Besides, there was also the little matter of what remained of the Black family’s holdings. Which were now apparently up for grabs.

• • • •

By the end of 1981; around when we are invited to assume that the attack on the Longbottoms took place; according to the revised tapestry dates, the only members of the Black family left alive and at liberty were some half a dozen members of the older generations, and Cygnus’s three daughters. The heir, Sirius was in Azkaban and he was not coming out alive. Indeed, one rarely survived all that long in Azkaban, so the clock was ticking. The older generation would eventually all die off too, and the property would ultimately devolve upon the sisters.

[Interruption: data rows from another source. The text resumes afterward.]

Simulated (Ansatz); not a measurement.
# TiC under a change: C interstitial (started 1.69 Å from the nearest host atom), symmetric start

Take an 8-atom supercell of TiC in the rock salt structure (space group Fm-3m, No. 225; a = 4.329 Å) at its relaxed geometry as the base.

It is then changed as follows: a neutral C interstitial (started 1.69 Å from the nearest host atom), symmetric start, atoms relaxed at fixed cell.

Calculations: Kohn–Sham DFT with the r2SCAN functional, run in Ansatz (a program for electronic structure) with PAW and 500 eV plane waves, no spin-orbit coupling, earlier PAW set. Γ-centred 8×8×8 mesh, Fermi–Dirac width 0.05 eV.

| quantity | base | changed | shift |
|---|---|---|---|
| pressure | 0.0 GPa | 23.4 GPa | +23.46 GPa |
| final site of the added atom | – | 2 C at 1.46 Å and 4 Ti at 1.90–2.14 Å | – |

And one of the sisters was already disowned, and out of the succession, so, of no further interest.

Leaving only (still childless) Bellatrix standing between all of the Black family holdings ultimately devolving upon Lucius’s own wife and infant son.

Lucius Malfoy wants the very best for his family.

He will do whatever it takes to get it.

Encouraging Bellatrix to go ahead and make a fool of herself is a doodle.

• • • •

However, now, over a decade down the track from the release of DHs, a question has been raised which actually proposes a possible answer to our recalcitrant question of why target the Longbottoms?

Admittedly, it doesn’t get us any forwarder on the question of who it was who “sent” the Lestranges after them, but it does at least raise a viable reason as to why.

At the end of CoS, Albus is grandly “Explaining It All”, as usual, and drops the information in passing that Tom is back lurking in Albania.

How did he know that?

Yet another Never-Asked-Question, eh?

And it needs to be asked.

Who was it, after all, that told Albus about Tom’s Albanian connection?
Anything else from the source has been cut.